Chewing Gum II

Chewing Gum II

15C Entertainment Building, 30 Queens Road Central Hong Kong, China Friday, February 10, 2017–Saturday, March 11, 2017 Opening Reception: Thursday, February 9, 2017, 6 p.m.–8 p.m.

Pace Hong Kong presents the themed exhibition Chewing Gum II. A sequel to the 2015 themed exhibition Chewing Gum, this exhibition continues Pace Hong Kong's sustained focus on the individual creative states of contemporary artists of different temporal, regional and cultural backgrounds. The everyday act of “chewing” alludes to the way in which the globalized context tends to dispel, even dissolve cultural differences, and to how the participation of the viewer produces new intertextuality between the artworks. The exhibition will open to the public on Thursday, February 9, from 6:00 to 8:00pm, and remain on view until March 11.

The works in this exhibition typify postwar contemporary art and present a rich variety of expressive techniques. Chuck Close, born in 1940, is a representative figure of American realism. The artist, who suffers from prosopagnosia (also known as “face blindness”), uses photographic technology to repeatedly paint portraits of faces, employing novel techniques to assemble and filter the reality captured by the camera. He has made frequent breakthroughs and innovations in the portraiture tradition to develop a unique way of seeing the world. The tapestries in this exhibition are the result of a collaboration with the Art Institute of Chicago that combines the traditional craft of tapestry with the artist’s unique method of disassembling images. These striking tapestries are the result of repeated experiments.

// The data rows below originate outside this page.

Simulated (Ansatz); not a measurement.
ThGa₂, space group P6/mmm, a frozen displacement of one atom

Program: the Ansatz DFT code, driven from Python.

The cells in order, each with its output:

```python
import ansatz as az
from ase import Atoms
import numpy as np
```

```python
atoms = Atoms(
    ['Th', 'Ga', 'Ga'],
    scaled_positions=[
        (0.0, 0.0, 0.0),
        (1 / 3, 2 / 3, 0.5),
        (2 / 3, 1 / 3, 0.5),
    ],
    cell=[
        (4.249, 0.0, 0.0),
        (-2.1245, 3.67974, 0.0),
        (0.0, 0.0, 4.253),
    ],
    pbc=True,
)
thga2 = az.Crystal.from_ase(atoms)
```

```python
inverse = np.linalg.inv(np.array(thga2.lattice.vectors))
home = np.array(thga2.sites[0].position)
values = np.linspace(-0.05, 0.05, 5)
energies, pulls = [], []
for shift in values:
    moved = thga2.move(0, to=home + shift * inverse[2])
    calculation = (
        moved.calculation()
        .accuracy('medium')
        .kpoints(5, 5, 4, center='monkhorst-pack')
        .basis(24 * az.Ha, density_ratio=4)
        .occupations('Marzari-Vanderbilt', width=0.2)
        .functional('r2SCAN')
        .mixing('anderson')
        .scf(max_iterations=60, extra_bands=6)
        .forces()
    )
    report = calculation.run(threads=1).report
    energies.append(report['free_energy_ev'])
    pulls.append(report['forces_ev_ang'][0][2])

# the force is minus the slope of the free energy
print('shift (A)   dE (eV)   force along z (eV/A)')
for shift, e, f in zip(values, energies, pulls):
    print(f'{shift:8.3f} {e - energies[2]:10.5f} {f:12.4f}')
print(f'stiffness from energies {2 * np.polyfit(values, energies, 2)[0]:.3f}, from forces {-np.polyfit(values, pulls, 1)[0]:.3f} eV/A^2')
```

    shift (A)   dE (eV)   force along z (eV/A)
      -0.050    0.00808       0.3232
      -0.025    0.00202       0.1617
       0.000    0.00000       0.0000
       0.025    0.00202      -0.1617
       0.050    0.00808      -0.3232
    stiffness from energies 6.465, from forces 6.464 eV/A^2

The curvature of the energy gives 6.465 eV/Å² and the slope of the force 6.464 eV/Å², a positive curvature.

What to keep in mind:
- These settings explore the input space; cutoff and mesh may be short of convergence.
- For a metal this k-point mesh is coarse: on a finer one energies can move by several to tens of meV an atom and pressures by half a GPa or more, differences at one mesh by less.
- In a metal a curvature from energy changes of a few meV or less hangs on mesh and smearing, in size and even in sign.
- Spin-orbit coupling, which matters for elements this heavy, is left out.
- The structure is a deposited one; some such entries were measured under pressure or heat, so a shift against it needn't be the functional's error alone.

Yoshitomo Nara, who grew up in postwar Japan, received a wide range of postwar popular culture influences, from Western rock music to Japanese anime. His portraits have a clear psychological thread. The naive and rebellious children under his brush can be seen as the artist's sustained dialogue with his own childhood, one which also reveals much conflicting sentiment. Since their emergence, these images have found powerful resonance around the world.

George Condo, another artist heavily influenced by popular culture, fuses the threads of Pop art style and classic paintings, excavating centuries of art history through a uniquely clever and bizarre visual language. Mother and Child has a particularly strong art history thread. Its form alludes to the mother and child Renaissance motif, while the two faces show a “Looney Tunes” influence. The artist once described his art as “Artificial Realism.” Compared to the figures in Condo’s typical works, the figure in Facial Composition on Green Sky serves as a form of deconstruction of the image. The artist has completely done away with the facial features in a deconstruction rarely seen in his work. Among Condo’s works, Facial Composition on Green Sky carries many defining compositional traits, including round eyes and large ears.

The works of Israeli artist Michal Rovner, also born in the 1950s, is marked by conspicuous regional politics. In a totemic, fable-like approach, she places contemporary struggles within a broader historical vision. The video work featured in this exhibition, Shayara R1, was inspired by a stroll through Jerusalem’s Old Quarter at dawn. It presents swaying cypress trees and her own shadow repeatedly flitting among the dry rocks, forming connections between the poetic atmosphere and political contention.

The works of American artist Tara Donovan are influenced by postwar consumerist culture. The works are often based on mass produced industrial products and everyday objects, employing the geometric beauty of repetition to produce profound sculptural installations. She has won many major art awards, including the first Calder Prize, and the Macarthur Genius Grant, one of America’s most prestigious art accolades. The unique prints featured in this exhibition are based on different arrangements of broken glass. The artist challenges the internal reactions produced by artworks made from everyday objects. More than just structural shifts, these are allusions created by the entire mass of the material.